As I was puzzling over this, I cooked up a more generalized theory of nerdiness, which can in turn be applied to just about anything, from Avengers to Zardoz.
My theory is simple: there’s a typical progression in how a modern viewer engages with certain pieces of media (or hobbies, or whatever), and the further down you go, the more time you invest, and the ‘nerdier’ it seems. The steps are as follows:
For better or worse, you have no knowledge whatsoever on the subject. Pretty simple.
Example: “What’s a Breaking Bad?”
At this point, you’re generally aware of the series’ premise, and possibly some of the key people involved. Maybe you caught a random episode here or there, or maybe you heard about stuff through your friends, or maybe it’s general cultural osmosis.
Example: “Oh yeah, Breaking Bad’s that show about the dad from Malcolm in the Middle as a chemistry teacher who cooks meth, right? My friend says it’s really good.”

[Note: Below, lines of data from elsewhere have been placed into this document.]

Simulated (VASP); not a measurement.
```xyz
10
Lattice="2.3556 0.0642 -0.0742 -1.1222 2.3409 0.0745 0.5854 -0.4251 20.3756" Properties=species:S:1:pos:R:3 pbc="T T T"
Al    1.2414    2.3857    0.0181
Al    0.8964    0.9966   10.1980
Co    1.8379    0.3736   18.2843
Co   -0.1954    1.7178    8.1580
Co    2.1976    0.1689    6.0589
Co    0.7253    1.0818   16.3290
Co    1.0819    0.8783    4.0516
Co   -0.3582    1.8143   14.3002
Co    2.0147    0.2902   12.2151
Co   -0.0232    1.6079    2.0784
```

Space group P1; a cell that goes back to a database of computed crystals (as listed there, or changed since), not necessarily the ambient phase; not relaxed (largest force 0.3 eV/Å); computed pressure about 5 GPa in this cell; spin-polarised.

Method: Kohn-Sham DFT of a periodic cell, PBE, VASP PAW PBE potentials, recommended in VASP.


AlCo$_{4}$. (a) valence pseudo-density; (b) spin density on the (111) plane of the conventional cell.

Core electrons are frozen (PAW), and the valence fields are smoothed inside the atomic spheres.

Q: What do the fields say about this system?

This is the ‘baseline,’ where you sit yourself down and watch the show, read the book, play the game, whatever. Just you and the TV, or book, and so on. Generally a passive experience.
Example: “Oh hey, Breaking Bad’s on Netflix!”
And here’s where you can start to get ‘nerdy,’ depending on just how enthusiastic you are about the show. It’s human nature to want to talk about things that you like- the real rub is finding someone else to talk about it with. The more popular something is, the easier it’ll be to find someone to talk to about it. Now, the wonderful thing about the internet is that it’s becoming much, much easier to connect with other fans. One could argue that this ease of connectivity has been the driving force behind the “Geek is the new cool” movement, with Hollywood cranking out Explodey Genre Blockbusters year after year now. It’s worth noting that the next few steps aren’t necessarily sequential; they tend to all blend together, but that makes for more confusing charts or something.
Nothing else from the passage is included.